Some older cars, a few, had 4-link style suspensions. Technology advancements are often not embraced early on. It sometimes takes a while for the advantages of various improvements in ch***is science to be seen. So today, here we are. Carry on...
Well, the motor is together, mostly. Just need to get the starter in and then we're going to break it in on the stand. My throttle bodies on my carbs look to be no good. I got them used, there's cracks in them, screws broken off, ect. So I am buying new ones and then the tunnel ram will go on at a later date. But man, those headers sure are cool!
I do not see a cooling system on your engine stand. Really need one to break in an engine. You should run it at least 20 minutes, vary rpm to properly break in cam & rings
Good luck little buddy! I should have the ch***is done this weekend and the body back on. Plan is to go to paint the 22nd.
Pretty exciting day. Finally called the ch***is "done" and put the body back on. Dragging it to the paint shop a week from today. I need to get the steering column in it. Couldn't be happier with the stance. Front end will come down a bit with the motor and trans in it. Rear end has room to adjust up. So I'm sure I will mess with it some.
Lets talk wheels. I'm going to roll around on the rallys for a little while, but I'd like to swap out the fronts. I don't really want to run the fake spindle mounts, but man they do look cool in my opinion. Leaning towards a 5 spoke of some kind, but I'm torn because I do have slotted and drilled rotors.... Not period correct but a hell of a lot safer. The rally's hide those pretty well.
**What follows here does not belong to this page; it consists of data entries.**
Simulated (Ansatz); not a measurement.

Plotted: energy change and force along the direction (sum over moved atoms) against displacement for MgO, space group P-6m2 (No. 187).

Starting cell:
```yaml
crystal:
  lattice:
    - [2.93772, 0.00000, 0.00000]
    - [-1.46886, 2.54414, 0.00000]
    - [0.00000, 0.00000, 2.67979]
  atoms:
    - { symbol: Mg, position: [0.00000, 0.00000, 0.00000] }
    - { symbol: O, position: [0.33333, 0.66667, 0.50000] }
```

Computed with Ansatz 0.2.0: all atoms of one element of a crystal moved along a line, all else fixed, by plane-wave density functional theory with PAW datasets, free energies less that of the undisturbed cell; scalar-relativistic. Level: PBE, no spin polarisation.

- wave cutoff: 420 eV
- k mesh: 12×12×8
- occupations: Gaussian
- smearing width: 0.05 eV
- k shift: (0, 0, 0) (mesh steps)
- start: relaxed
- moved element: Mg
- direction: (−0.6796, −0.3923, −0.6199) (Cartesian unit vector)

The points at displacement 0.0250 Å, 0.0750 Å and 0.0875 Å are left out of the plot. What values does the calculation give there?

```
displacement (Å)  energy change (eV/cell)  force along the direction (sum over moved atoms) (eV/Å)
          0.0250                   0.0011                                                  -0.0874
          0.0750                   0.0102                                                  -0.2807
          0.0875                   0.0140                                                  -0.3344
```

I was kicking around the idea yesterday of stock steelies with dog dishes. I like that look on lowered cars, not sure about a g***er. I will have to mess around with photoshop. Loud and clear on the faux spindles. I'm leaning towards a 5 spoke up front and stock steelies out back, just black.
I like dog dish hubcaps (on the right car), for a "street" g***er, no so much, besides, hubcaps were one of the first things to be removed on the real thing back in the day.
https://www.jalopyjournal.com/forum/threads/g***er-must-haves-and-cant-haves.822149/ Wheels were covered quite a bit in here
Ok... out in left field.. A wheel i hated as a kid, Chrome slot skinny's with steelies out back,chrome lugnuts, B(.)(.)B's..
I don't think that the parallel 4 bar will work. In my case I got wheel hop with my soft street tires; severe enough to break axles. I fixed the problem before I went to slicks. Take it easy on first tests..
Well that is concerning to hear. Tony from "stay tuned" runs this 4 link in his NASCAR powered '55 that he takes to all the drag and drives and it works well. He did bend one of the mounting brackets for the coil overs, but the car hooks well. Noted though. I wont be able to beat on it hard with this rear end anyways, and Im only making ~400 HP. (maybe)
Thats one cool thing about the 4 link - adjustability. In the photo I posted its at its lowest setting - I did that so I could measure tire clearance. But it can come up 3" total.
My personal choice is American Torq Thrust TTO's. They have the old school look of the 60's, and can be purchased as cast finish, or dark spokes. I chose as cast for my g***er.
Tons of drag race and street cars run parallel 4 links. I think shock choice and spring rate and bar adjustment can correct most issues. @seb fontana what did you fix to correct wheel hop?
This is a decent article How to Tune a Four-Link Suspension System https://share.google/4b0btVRPHhT9qd29J
The OP has no adjustment for top bar angle like in above #19 post. I started out with parallel bars and had the wheel hop. Lucky I made the brackets with lots of adjustment holes, put angle in top bar like above and fixed issue. ""Tons of drag race and street cars run parallel 4 links. I think shock choice and spring rate and bar adjustment can correct most issues"". Once you adjust the bars they are no longer parallel; are they?